Fine Dining: Very reliant on the quality of the chef, on the design of the kitchen, the availability of good meats and produce. In fine dining the menu isn’t extensive, but it is in constant change, If the menu doesn’t change, it means that the chef has lost his push to give his customers the best he can do.

Customer excitement, availability of local products, seasons will all drive the fine dining menu.

Two other factors are critical to good food execution. A good sous-chef and team, as each step in the preparation is critical. And finally, is well developed cooking processes and methods that are reproducible, and can produce the best food in a timely manner, even in the middle of a busy service.

Casual Dining: Similar to fine dining, but more process driven, and less reliant on the skills of the kitchen team. Menu has to be designed thinking of how to deskill the labor required, and how to make it fool proof. Selection of equipment is critical, as well as how the recipes are written and executed, with ticket times that are kept to a minimum.

This process of producing the best one can get out of the available ingredients, cooking in equipment that is accurate and repeatable. For example roasting chickens in a convection oven that has a temperature differential of +/- 20 degrees will not give the desired results, and will require a skilled chef/cook to make it work. A good combi oven will roast chickens consistently time after time, and in a shorter period.

Separating the cooking from the finishing is also essenital to reduce times and skills. Finishing can be done quickly and does not require high skilled cooks, versus cooking hamburgers, steaks, chicken on a grill from scratch, which requires a skilled grill cook.

Menu changes will be weekly special and seasonal changes. Menu should be kept short.

Fast Casual: More process driven. menu changes very little. Service times are critical (hence the name FAST Casual). Service times should be constant, even when the restaurant is in the middle of lunch/dinner rush. A fast casual restaurant should have service times of less than 6 minutes. The best ones target under 2 minutes.

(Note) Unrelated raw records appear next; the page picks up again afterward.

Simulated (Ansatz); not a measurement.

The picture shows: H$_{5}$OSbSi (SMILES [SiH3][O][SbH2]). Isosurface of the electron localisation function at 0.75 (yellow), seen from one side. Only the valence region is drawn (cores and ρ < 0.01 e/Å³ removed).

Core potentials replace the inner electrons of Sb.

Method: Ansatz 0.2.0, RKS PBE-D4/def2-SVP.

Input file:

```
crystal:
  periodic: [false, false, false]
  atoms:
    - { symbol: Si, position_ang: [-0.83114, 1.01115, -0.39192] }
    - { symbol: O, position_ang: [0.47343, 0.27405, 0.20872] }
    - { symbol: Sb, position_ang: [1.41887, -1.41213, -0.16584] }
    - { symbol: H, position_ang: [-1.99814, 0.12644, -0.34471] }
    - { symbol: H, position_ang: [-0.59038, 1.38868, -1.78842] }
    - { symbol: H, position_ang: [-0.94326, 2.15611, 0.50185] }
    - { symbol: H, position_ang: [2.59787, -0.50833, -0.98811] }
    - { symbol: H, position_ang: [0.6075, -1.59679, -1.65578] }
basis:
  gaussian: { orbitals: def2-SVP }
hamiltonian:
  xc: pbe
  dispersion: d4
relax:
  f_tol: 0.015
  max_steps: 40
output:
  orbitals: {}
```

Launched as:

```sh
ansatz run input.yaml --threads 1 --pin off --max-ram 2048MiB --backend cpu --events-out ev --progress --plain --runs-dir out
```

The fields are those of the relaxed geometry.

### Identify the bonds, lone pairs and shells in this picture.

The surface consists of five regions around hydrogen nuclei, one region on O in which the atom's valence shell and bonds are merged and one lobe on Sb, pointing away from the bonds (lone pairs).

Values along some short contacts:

The design of the service model is critical. Depending on the menu, this varies from a serveline with payment at the end after customer has his order,or order pay and get a number or give ones name and wait for the order to be fulfilled. The danger of this second model is that once a customer is given a number, he loses control fo his time.

Some concepts use a hybrid model, where some items are fast and customer orders and pays , while other items they order, pay and wait for order (Starbucks model).

Quick Serve (QSR): Typical setup is to have a line of POS/Cashiers, customer orders and waits for order to be fulfilled. In many cases their is also the Drive-Thru element, which can be over 70% of a units business. In these restaurants the bottle neck is typically in the order fulfillment, a the kitchen can make the orders quicker than they can be fulfilled.

Order accuracy is paramount, as mistakes, especially in the drive thru are very disruptive to throughput. Most QSR run an order accuracy of about 90%.

In very busy restaurants, self order kiosks with separate pick-up windows will increase throughput. In France in busy restaurants McDonald and KFC have seen sales increases of over 20% with selforder kiosks, which in the QSR world is enormous.

On the menu, cooking processe, kitchen layout, it is all about efficiency and keeping the labor skills required to a minimum.


Team skills have to be in organization and service, not on cooking.